Big Data in Manchester
Mike summarised big data and its potential far more eloquently than I could, so I defer in this instance. What is critically important to me is the collaboration that occurs in the wider community. We as developers entered this event with a number of things on our mind. First up was to build broad links between ourselves, as a service provider, with public and private sector data analysts and with academia. It’s important to us to listen to what people really want, and this was a great opportunity to engage. Next up, what do businesses need to succeed? How can we help them minimise set up and operational costs, and make them more productive? We had a good time doing all of this which I shall delve into without further ado.
The day kicked off with a cup of tea and a series of introductions by the University of Manchester who organised the event. After being divided into teams we were ushered into a creative space within The Landing at MediaCityUK. The task: using data sets provided by Manchester City Council, the University of Manchester and Aridhia (who also provided cloud based data analytics software in the form of AnalytiXagility). We were to mine the data and look for insights that could aid the local community. It also provided ample opportunity to get a feel for how Big Data works and the challenges faced while working with it. We opted to drill into a dataset of ~700,000 twitter messages from a broad region encompassing Greater Manchester and Lancashire and see what could be derived. My initial intuition was to dive in with a custom C++ application to leverage the high performance offered (besides my knowledge of data mining is non-existent, so stick to what you know!) Fairly quickly longitude and latitude were able to be extracted and used to generate a heat map overlay which could be plotted on Google’s maps API. Everything looks much as you’d expect with a fairly even distribution over built-up areas, tending to increase in the major urban centres. There were some rather obvious anomalies however which were worth further investigation.

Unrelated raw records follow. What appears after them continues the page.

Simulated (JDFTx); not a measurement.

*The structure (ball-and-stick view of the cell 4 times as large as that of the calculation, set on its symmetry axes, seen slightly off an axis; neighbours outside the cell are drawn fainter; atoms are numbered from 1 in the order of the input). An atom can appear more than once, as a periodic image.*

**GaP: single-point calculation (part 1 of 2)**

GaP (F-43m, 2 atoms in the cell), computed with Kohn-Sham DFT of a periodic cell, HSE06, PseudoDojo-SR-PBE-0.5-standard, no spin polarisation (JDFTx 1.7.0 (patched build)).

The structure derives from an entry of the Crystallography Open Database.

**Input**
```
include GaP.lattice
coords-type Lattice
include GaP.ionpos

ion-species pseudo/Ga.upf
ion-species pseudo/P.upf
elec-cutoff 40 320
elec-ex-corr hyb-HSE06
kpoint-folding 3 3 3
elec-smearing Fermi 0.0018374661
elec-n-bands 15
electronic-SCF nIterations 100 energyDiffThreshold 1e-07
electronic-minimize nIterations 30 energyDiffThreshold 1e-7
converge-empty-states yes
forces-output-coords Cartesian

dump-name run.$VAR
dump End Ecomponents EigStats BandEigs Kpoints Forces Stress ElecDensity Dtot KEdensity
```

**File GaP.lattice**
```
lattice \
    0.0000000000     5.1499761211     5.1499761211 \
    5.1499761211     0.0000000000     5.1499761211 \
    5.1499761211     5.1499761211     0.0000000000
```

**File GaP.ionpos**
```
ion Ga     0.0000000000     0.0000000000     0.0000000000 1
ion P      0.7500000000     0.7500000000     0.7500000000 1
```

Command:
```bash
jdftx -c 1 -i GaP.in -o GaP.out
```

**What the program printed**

As it turns out there are some prolific tweeters out there. We are talking in the order of thousands of messages over a single month. Oddly enough most of the small red hot spots are actually single users, one user in particular had something of an infatuation with 5 Seconds of Summer! This highlights one of the challenges we discovered with Big Data in general; filtering out the irrelevant data that skews the picture. Veracity of data as is the parlance within IBM. So what was important to all these twitter users? First we were able to construct a dictionary of all the words used, then allow discrete users only a single vote as to a word’s popularity. This had the effect of mitigating the impact #5SOS and @Luke5SOS had on the overall picture. Given the data set covered a period of June-July it was unsurprising that #WorldCup2014 was on everyone’s mind. More surprisingly the most popular celebrity was @GaryLineker. Using further techniques such as sentiment analysis revealed Gary is generally regarded in a positive light by Greater Manchester, he’ll be pleased to know! To bring the day to a close we presented our tenuously useful findings to the participants. It was good to see the work of professional data analysts to see what is truly possible with analytics.
Big Data is difficult. First, acquiring the data. There is a lot out there, but you need to gather enough relevant to your studies. Then there is cleaning the data up to reduce noise caused by power users or automated services (one of the most prolific accounts was that of a ‘word of the day’ service). Finally there is the actual analysis, discovering semantics, links and trends. But it was educational to learn all this first hand. Some interesting leads which came out of the day were the Hadoop Manchester group, useful for anyone interested in how big data is done in local business, which I will try to attend. Secondly, and this links in nicely to my time in Italy where these technologies were discussed, there is a lot of interest in data flow analysis (e.g. Apache Spark) as a successor to the map-reduce paradigm, and SQL on Hadoop. We’d be really interested to hear your thoughts on this as they are definitely services we’d be eager to offer.